In 1989 Ralph Miliband outlined two possible scenarios for the future of class conflict. In the first, the deregulation and de-unionization of economic life would be mirrored at the political level. Social Democratic and Labour parties might retain their names but the notion of a fundamental challenge to capitalism would have become decisively marginalized. Conflicts would continue but would not constitute a threat to the social order; they might even strengthen it, by functioning as safety valve or prompt to minor reforms. An exception would be terrorism, practised by tiny groups at the extremes of the political spectrum. This would be ‘a problem and a nuisance’ but quite incapable of destabilizing a securely legitimated system.

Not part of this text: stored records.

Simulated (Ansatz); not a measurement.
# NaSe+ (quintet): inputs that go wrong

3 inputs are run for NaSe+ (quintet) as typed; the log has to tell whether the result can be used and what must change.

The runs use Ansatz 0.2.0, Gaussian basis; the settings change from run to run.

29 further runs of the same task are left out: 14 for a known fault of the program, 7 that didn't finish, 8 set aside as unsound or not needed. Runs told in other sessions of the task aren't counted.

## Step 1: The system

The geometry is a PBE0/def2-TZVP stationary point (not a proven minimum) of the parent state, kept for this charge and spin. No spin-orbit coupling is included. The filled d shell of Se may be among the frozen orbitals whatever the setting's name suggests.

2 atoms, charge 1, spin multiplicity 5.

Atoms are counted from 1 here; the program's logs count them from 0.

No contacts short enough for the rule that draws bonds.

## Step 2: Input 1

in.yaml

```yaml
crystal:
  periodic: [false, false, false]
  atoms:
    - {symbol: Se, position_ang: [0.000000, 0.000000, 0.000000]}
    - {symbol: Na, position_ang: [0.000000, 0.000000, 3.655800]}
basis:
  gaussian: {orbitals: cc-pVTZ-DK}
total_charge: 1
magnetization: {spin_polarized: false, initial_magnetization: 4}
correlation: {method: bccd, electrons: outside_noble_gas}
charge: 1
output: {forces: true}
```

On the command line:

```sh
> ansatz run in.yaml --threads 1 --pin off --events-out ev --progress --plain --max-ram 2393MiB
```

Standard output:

Miliband himself dissented from this view. Firstly, he pointed out in Divided Societies, such a development should be understood not as a lessening of social conflict but rather a massive extension of ‘class struggle from above’. More importantly, the nature of capitalism itself—a process of domination and exploitation that was intrinsically incapable of making rational or humane use of the immense resources it had brought into being—would renew, from generation to generation, the search for a systemic alternative. The balance between a sober appreciation of class forces and reasoned hope for a better world was central to Miliband’s work as a political scientist, which provided such a solid keel for the various generations of the New Left, through his books—Parliamentary Socialism, The State in Capitalist Society and others—the annual Socialist Register and his many contributions to this journal, of which he was a founding editor. Michael Newman’s meticulously researched biography casts new light on the formation of Miliband’s world view and the passions that lay behind it.
He was born not Ralph but Adolphe, in Brussels in 1924. His parents—Samuel, an artisan leather-worker, and Renée, who ran a market stall selling hats—were newly arrived in the city: working-class, Yiddish-speaking immigrants, fleeing the economic chaos of postwar Poland. Samuel had been a member of either the Polish Socialist Party (Miliband’s recollection) or the Jewish Socialist Bund (that of his younger sister Nan). The price of political citizenship in Belgium was more than they could afford, but Samuel Miliband taught himself enough French to follow international affairs in the newspapers and to discuss with his nine-year-old son Hitler’s accession to power, the Spanish Civil War and especially, as Miliband recalled later, ‘the daily events in Paris, changes of ministry, the respective merits of this or that leader’. If his parents inevitably linked the rise of Nazism to earlier experiences of Polish anti-Semitism,
The French connexion was greatly strengthened by the fact that Léon Blum, a Jew, was leader of the French Socialist Party, and in 1936 Prime Minister . . . The political climate in our home was generally and loosely left: it was unthinkable that a Jew, our sort of Jew—the artisan worker, self-employed, poor, Yiddish-speaking, unassimilated, non-religious—could be anything but socialistic.
He was sixteen when the Nazi assault on Belgium tore the family apart. Miliband and his father fled towards the coast, walking all through the night to reach Ostend where they had to battle for a place on the last boat to Britain. They reached London on 19 May 1940. His mother and little sister, too young for the journey, clung on in Brussels until the round-up of the Jews in 1942, when they managed to find refuge on a farm. Working as a furniture-shifter in blitz-struck London—and now renamed Ralph at the insistence of his landlady, who found Adolphe insufficiently patriotic—Miliband recorded his impressions of the country (in French) in his teenage diary:
England first. This slogan is taken for granted by the English people as a whole. To lose their empire would be the worst possible humiliation . . . When you hear the English talk of this war you sometimes almost want them to lose it to show them how things are.
A few weeks later, exploring bomb-sites in the West End: ‘You feel in these ruins a wealth which hasn’t gone, which will begin again tomorrow, and for which this bombing is not a major crisis’, whereas: ‘in Whitechapel, in the Jewish area and the slums, the devastation is really terrible. Rows of people, waiting to be evacuated. New wretched refugees, like the others, with a bundle on their shoulder. Shame and indignation and fury. You ask yourself: how can they live like this?’ The instinctive, almost innocent sense of moral outrage at such inequity was not just the reaction of a war-traumatized working-class teenager. Four years later, as a Royal Navy interpreter, he would describe the ‘flagrant, enormous’ difference between officers and men on board an overcrowded destroyer as ‘the negation of elementary democracy’—a gulf as wide as that between ‘a palatial 300-room country house and a Lambeth slum’.